Spend enough time around CEOs and founders, and a pattern emerges. No matter the industry, whether professional services, property, manufacturing or retail, the same question surfaces, often framed differently, writes Thuto Motsie CA(SA), CEO of Thamani, an audit and advisory firm founded in 2014.
“How are we really doing?”
This is usually asked in a boardroom, sometimes over coffee, occasionally in moments of concern when something just does not feel right. The uncomfortable truth is, your business has already answered that question. The issue is not whether the answer exists. It is whether you are actually paying attention.
The signals most leaders miss
Businesses communicate in patterns - like a steady increase in revenue, but declining margins, or a top client that is growing but gradually becoming less profitable. If teams are busier than ever, but cash is tighter than it should be, or sales targets are being hit, but at the cost of aggressive discounting, that is your business talking.
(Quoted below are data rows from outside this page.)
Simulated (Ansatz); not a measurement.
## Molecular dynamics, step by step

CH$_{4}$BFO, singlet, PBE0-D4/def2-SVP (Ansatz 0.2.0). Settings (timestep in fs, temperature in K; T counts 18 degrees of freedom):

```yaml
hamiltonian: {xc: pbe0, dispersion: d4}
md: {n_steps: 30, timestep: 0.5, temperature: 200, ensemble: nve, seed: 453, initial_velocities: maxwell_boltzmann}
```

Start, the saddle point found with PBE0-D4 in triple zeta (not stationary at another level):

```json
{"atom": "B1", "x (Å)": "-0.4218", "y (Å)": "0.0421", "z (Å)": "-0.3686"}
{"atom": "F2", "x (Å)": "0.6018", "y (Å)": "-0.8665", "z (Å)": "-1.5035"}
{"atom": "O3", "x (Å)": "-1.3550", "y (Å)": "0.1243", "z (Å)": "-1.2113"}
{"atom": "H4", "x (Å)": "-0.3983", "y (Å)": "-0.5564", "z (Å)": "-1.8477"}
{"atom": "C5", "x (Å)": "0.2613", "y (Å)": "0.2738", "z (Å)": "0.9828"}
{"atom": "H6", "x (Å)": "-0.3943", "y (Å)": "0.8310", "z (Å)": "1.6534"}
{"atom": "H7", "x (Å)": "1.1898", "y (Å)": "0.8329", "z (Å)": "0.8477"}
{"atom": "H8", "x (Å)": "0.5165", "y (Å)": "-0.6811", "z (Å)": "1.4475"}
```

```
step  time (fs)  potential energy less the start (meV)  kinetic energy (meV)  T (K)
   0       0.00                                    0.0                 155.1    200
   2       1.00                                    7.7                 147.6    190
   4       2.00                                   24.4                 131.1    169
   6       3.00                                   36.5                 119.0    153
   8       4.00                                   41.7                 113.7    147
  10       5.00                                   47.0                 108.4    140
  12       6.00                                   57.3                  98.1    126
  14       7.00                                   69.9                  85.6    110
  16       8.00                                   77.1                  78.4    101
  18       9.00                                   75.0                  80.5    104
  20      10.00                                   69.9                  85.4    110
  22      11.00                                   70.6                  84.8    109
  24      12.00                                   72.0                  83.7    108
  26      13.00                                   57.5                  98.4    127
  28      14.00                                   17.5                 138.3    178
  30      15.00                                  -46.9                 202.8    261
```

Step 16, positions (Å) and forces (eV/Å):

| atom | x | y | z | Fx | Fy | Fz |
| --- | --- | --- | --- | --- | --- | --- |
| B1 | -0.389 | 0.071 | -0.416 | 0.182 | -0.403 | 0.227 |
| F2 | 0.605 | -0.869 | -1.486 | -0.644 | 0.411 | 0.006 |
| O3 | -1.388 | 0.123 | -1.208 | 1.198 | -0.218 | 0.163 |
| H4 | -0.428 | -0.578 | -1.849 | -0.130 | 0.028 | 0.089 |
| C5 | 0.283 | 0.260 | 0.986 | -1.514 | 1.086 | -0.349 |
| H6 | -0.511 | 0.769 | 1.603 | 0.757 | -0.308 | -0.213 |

Individually, these signals seem manageable. Together, they tell a story. And in many mid-sized, founder-led businesses, that story is either misunderstood or, worse, ignored, because many business leaders are often too close to the action, relying on instinct and experience rather than structured insight.
When busy feels like success
There is a particular trap that growing businesses fall into: equating activity with performance. The phones are ringing. The pipeline is full. The team is stretched. Revenue is climbing. It feels like momentum. But beneath that momentum, a different reality can be unfolding: low-margin work creeping into the portfolio, delivery costs expanding and cash flow tightening despite strong sales figures.
This is where many businesses lose control exponentially, because without clear financial visibility, growth can become expensive. And expensive growth is often mistaken for success, until it is not. A question most businesses do not ask until it is too late is, "If your business grew by 25% in the next twelve months, would your operations hold up?" That is, beyond your sales pipeline, operations, processes, reporting lines, systems and controls.
The businesses that scale well are rarely the ones with the most aggressive targets. They are the ones who have pressure-tested their infrastructure in advance. They know where the weaknesses are, which controls are weak and which are strong. They do not wait for a crisis to discover contingencies. This is especially true for unlisted, owner-managed businesses in South Africa, where decision-making is fast, but formal governance structures are often still developing. The absence of a listing does not remove the need for rigour. In many ways, it makes it more important.
Your numbers are not just numbers
Many leadership teams still treat financial data as a backwards-looking exercise - something for month-end, auditors or compliance. That thinking is outdated and risky. Financial data, when used properly, is about present-day decision-making. It tells you whether you are selling the right things, delivering them at the right cost, and turning effort into cash. In other words, it tells you whether your business model is actually working.
The disconnect between data and insight
Most businesses are not short of data. They have accounting systems, reports, spreadsheets and dashboards. Still, when you sit with leadership, there is often hesitation, and unanswered questions come to the fore.
“I am not sure which clients are actually most profitable.”
“We are growing, but margins feel under pressure.”
“Cash should not be this tight, given our revenue.”
The real gap is a lack of clarity, because raw data does not drive decisions, but interpreted data does.
How does that work in practice?
Instead of “Revenue is up 12% this quarter,” you start hearing “Revenue is up, but margin per client is down 4%. Why?”
Instead of “We need more sales,” you get “Which sales are we actually trying to grow?”
Instead of “Cash is tight,” you ask, “Where exactly is cash getting stuck?”
Listening is a discipline
Your business is not silent. It constantly tells you where you are making money, where you are losing it, where you are exposed, and where the real opportunities lie. But listening is not passive. It requires structure, focus and the willingness to confront what the data is actually saying, even when it challenges your assumptions.
The most grounded leaders do not wait for the annual audit to find out how the business is performing. They build clarity into their rhythm. They track the few metrics that actually matter and they ask better questions, not more often, but more precisely. And beyond just managing the business they have, they build the business they are planning to become. The best CEOs and founders do not have perfect information. But they do have a clear, consistent view of what matters, and the discipline to act on it. That is far more valuable.
Your business is always communicating with you through every invoice, cost line, payment delay and margin fluctuation. Every business that fails gradually has the data to save itself. Most simply prefer the story that requires less courage to confront what is at hand.